Godwin Isenyo, Kaduna
the Consumer Protection Council has said it will collaborate with the National Agency for Food and Drug Administration and Control and the Standards Organisation of Nigeria to ensure that fake and adulterated goods are stamped out of the country.
The Director-General, CPC, Babatunde Irukera, stated that a legislation that would impose stiffer penalties on sellers of fake and manufacturers of adulterated products was in the offing.
Irukera spoke with journalists after he paid courtesy call on the Kaduna State Governor, Malam Nasir el-Rufai, at the Sir Kashim Ibrahim House in Kaduna, the state capital.
Irukera stated, “Just last week, I had a meeting with the DG NAFDAC. One of the subjects of our meeting was that there should be a state of emergency in the food and drug sector.
“We are working very hard to provide a strong support and advocacy for the legislation to see the light of the day.”
According to him, if eventually the legislation scales through, it will provide stiffer penalties for people who sell and manufacture fake and adulterated products.
He added that beyond the legislation, the council was working on creating collaboration between the regulators like SON, NAFDAC and the CPC.
“I am sure in the coming weeks, there will be a joint enforcement initiative,” he said.

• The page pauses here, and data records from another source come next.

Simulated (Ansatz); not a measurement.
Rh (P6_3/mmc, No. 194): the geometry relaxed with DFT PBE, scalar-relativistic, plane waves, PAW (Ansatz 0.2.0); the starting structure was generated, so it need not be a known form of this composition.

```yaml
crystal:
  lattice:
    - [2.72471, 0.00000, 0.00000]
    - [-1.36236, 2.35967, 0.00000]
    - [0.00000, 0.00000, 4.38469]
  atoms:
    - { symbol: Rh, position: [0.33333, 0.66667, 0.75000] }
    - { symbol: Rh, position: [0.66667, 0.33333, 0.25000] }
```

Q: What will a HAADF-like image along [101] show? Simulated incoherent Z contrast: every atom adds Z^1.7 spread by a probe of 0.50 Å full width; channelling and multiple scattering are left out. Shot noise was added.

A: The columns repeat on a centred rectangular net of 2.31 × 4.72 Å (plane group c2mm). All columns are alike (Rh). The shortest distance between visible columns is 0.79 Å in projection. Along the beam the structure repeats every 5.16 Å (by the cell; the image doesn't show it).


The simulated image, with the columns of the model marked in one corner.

Earlier, during a courtesy call on el-Rufai, the DG explained that the purpose of the visit was to brief the governor about the quality assurance campaign, which the CPC was embarking upon in collaboration with United Nations Industrial Development Organisation.
He said Kaduna was the second state his team was visiting because of its population, size and strategic importance to the campaign.
According to the DG, the campaign is about educating the public not to be complacent about the goods and services at their disposal, as the people have the right to demand and insist on quality.
Responding, el-Rufai contended that the rights of the consumers were not adequately being protected and described the campaign as apt.
He said, “To me, when you are talking about consumer protection, I used to think it is all about good products and services. My mind didn’t go to education. I don’t think today consumers in the country are adequately protected in terms of the products they use and the services being rendered.
“If we take the area of goods being floated in our markets or the building industry, there is much to be desired. Today, poor products are everywhere. We have witnessed the collapse of buildings occasioned by substandard materials.”
Represented by his deputy, Mr. Barnabas Yusuf Bala, the governor stated that substandard materials and services abound everywhere, adding that the state was ready to support the council to achieve its objective.